The International BAseball Federation History

I

The first international Baseball event took place at the 1904 Olympic Games in St. Louis, USA, which included some exhibition games. The experience was a success and was repeated at the 1912 Olympic Games in Stockholm, SWE.

Leslie Mann, a popular ex-professional player from the USA, led the promotion of Baseball in his country with the founding of the National Baseball Congress (NBC) in 1931. The NBC took the first steps towards recognizing Baseball as an Olympic sport.

In 1935 Takiso Matsumoto, professor at Meji University in Japan, invited an American team selected by a committee composed of Leslie Mann, Avery Brundage, Lyman Bingham and Judge Mederick Horfman. This was an historic event because for the first time, a Baseball game was broadcasted by radio from one continent to another.

The Baseball exhibition in 1936 at the Berlin Olympic Games was an enormous success as 125,000 spectators (still a record attendance at a Baseball game) filled the Olympic Stadium to watch a game between two teams from the U.S. This demonstrated to the sport’s leading figures that the future of Baseball depended on its international impact.

In August 1938, the first “Baseball World Cup” was held in London with the participation of just two teams, the United States and Great Britain, who played a series of five games starting on August 13th. The British team won four of the five games. In order to consolidate and promote international competition, the International Baseball Federation (IBF) was formed and Leslie Mann was named its first General Secretary and Treasurer.

The following year, the second Baseball World Cup included the USA, Nicaragua and the host country, Cuba.

In 1940, despite the Second World War, seven teams took part in the third Baseball World Cup. The competition was held in Havana, CUB, where the next two Baseball World Cups would also take place. During this Championship, delegates from the affiliated countries met to elect two Cubans: Laureano Prado Clark and Jaime Mariné, as the International Federation’s Secretary-Treasurer and first President, respectively.

At the 1944 Congress, held in Caracas, VEN, delegates elected Jorge Reyes of Mexico, as President and his compatriot Gustavo de la Torre as Secretary-Treasurer. The Federation changed its name to the Federación Internacional de Béisbol Amateur (FIBA).

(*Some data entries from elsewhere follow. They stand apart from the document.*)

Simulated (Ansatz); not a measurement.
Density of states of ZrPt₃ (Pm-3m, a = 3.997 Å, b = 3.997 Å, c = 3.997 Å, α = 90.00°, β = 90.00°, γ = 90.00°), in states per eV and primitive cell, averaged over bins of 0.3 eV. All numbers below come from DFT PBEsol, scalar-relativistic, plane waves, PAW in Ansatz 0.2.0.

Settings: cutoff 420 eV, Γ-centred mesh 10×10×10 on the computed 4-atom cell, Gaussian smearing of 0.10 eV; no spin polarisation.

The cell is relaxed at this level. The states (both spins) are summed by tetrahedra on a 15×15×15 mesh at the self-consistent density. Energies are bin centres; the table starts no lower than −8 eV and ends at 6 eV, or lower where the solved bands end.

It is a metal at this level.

According to the rules of that time, the new FIBA President was to be elected from the country hosting the Baseball World Cup. Therefore, the new president in 1945 was Pablo Morales of Venezuela.

In 1947, the FIBA Congress entrusted the organization of the next Baseball World Cup to Nicaragua and the presidency was passed to Chale Pereira Ocampo, while Ernesto Ruiz Morales was elected Secretary-Treasurer.